I grew up in Chicago, this is how it worked then/there, you had to know someone to get a city job. I thought a federal judge banned the practice.


City must be on a break….somebody just thumbs downed every comment.


Ha! Ha! But seriously: the board of supes just returned from a fifteen minute break. Adam = 1 thumbs down.


With reporting like this I wonder what is in store for Karen Velie next?


Running a bridge class without a license, defamation of character law suit by SLOPD cop Josh Walsh, giving aid to Cliff Anderson without authorization from CAPSLO, driving a red car on a blue street….


“Giving aid to Cliff Anderson without authorization from CAPSLO”


Are you kidding me!? I personally supplied food, money and construction work to Cliff as a compassionate citizen. I wasn’t aware I needed authorization from a corrupt organization to bestow a bit of kindness.


YDuck… I was being FACETIOUS.


Please continue to donate all you want but you will have to ‘tithe’ 70% of your income to Family Ties.


I just love that “f****d you over again” grin on Dietrick’s face.


How much money has it cost us citizens so far because of her incompetence at attempts to skirt the laws? Remember the homeless parking crap? What a piece of work.


I have friends at the City and they say the hiring process is so corrupt. It is not based on what you know but who you know, how well you play the game and almost all the department heads have been replaced under Katie as well as mid-management. The word in the halls is that Katie is a real piece of work as well as Mike Caldron (nice guy, totally incompetent as a manager and should have stayed in Community Development). Bottom line, people are not happy with management and the way things are wrong. Wonder why?


Yeah? So what can we do? I’m done pointing out how corrupt and incompetent these people are. The malfeasance is insane in SLO (city and county); time to call a spade a spade and get these people OUT. I mean, what has to happen for them to be FORCIBLY REMOVED? Catching them LIVE on video with their pants down? Literally, what is the straw that will break this camel’s back?


Elections have consequences. Katie is a consequence. If Brown or I had been elected there would be three votes to replace her.


Kevin


That would be a good start, but the corruption runs deep. What about Dietrick, Irons, Johnson, Codron and others. For that matter everyone in HR, starting with the mini gail Wilcox who has slept with cops and fireman during negotiations. They are all complicit in this corruption?


All those (except Dietrick) are hired by Katie. See my prior post.


Did anyone notice the relatively low amount of thumbs down dislikes on this article.


Could it be that the SLO County Board of Supervisors are in session now?


And I suppose you all believe it would be a reasonable use of public resources to spend $200 per ad, plus staff time recruiting and interviewing candidates for the numerous temporary jobs that last anywhere from 1 week to a few months? There is ZERO corruption here. Use your head.


There is no corruption here folks, nothing here to see, pay no attention to that woman behind the curtain.


Sure a permanent full time position that suddenly became temporarily temporary! RIGHT.

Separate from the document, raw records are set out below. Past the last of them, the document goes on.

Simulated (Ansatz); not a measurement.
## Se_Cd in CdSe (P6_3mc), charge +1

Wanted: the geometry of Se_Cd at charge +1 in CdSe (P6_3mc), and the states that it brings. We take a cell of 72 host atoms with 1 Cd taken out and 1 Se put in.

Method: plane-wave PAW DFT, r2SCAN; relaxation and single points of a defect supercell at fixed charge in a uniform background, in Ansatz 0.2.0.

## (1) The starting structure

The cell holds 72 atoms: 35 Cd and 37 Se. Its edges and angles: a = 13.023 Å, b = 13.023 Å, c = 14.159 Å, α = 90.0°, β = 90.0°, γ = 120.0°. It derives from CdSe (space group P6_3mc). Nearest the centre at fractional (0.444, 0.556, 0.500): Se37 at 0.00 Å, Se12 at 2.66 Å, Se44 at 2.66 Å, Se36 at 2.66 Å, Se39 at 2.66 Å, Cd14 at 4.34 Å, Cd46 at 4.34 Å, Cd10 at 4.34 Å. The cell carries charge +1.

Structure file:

As for the cost of advertising, you have to be kidding me. Ever hear of Craig’s list, or how about posting the position in the city lunch room or with the union?


Have you noticed it’s Always someone like “Reality this” Or ‘super ethical” That.. that is the most cluelss and unethical?


TruthFariy and wiserguy being perfect examples of that.


You are so right, Bend-A-Ho…and clever, too.


clueless! Check the facts. everything reported on Cal Coast is like a soap opera. Giving you just enough mis-information to make you draw ridiculous conclusions


So supply some facts that contradict these then.


How about this: There is no position in the Community Development Department called administrative executive assistant.


yeah, craigslist is the place to find quality people


Realitycheck22 How about this – Monica Irons, the HR Director at the City of SLO could have posted the position on the City’s own website under Jobs where the post many positions from full time permanent, part time, contract and yes even temporary full time positions are posted. There are also a dozen other free government based websites where government agencies can post positions free of charge. Simply put if you are going to piss on people, don’t expect them to believe you when you say it is raining!


This is not the reality that check22 is looking for, though. I get the impression many people close to government (progressives, especially) live in a False Reality of their own creation.


What some people clearly don’t like is the fact that CCN staff and readers ARE using their heads.


“Human Resources Director Monica Irons said that because they converted the position temporarily to a non-permanent post the city is not required to inform city employees or the general public about the job opening.”


“It is unclear if he is qualified for the job as the spaces to provide education levels completed or his last employment position were left blank on his personnel form.”


That pretty much says it all. Somebody did a favor for somebody and got caught.


Yep, pretty hard to say this is anything but nepotism.


look up the definition of nepotism. Dietrick was not the decision maker and does not supervise the position


Does MALFEASANCE work for you, then?


Foot: meet mouth.


Yeah…..and we here in Morro Bay are seeing just how “ethical” the Irons clan are.


So on one side of the face it’s “We have to spend this big sum of money on salaries and benefits so we get the best and brightest”, the other face says “We can’t waste $200 on ads so we can get the best and the brightest”, anyone see a problem with both faces?


As an employer I have to constantly run decisons through the “How Does This Look” filter. This is why public officials have the reputation they do. Dummies.


so a perfectly qualified person can’t have a jb because “it looks bad” to people who don’t care about the facts?


No, but with the legal scrutiny that private employers can face, they have to have some paperwork justifying their decision that a given person is indeed “the best qualified.” Unless you have some information to the contrary, in this case, there isn’t any paperwork to prove the person hired was qualified and no attempt to find others who might be equally or better qualified. In addition, public employees are paid from taxpayers pockets. In such case, the standards for hiring should be even more stringent than a private employer.


Quit being disingenuous and offer some evidence that this was ethical behavior rather than a blatant end-run around standard hiring practices.


Your comment is classic “straw man” rhetoric best reserved for bumper stickers instead of conjecture.


I’ll simplify it for you: Yes “because it looks bad” is valid reason not to do something… at the very least it means the decision will have to pass through an extra level of scrutiny. Having a blank work history on an application is an example of not taking extra care.


In the real world (private sector) we do this all the time. In Candyland (the public sector) it should be even more important because it’s our f’ing money and not theirs.


RC22: You are either a bureaucrat, hiding in academia, or 12. Be honest and tell me what I win.


So if someone sues the cit,y will Christine say they need to hire outside counsel to handle this so there isn’t a conflict? Your tax dollars at work!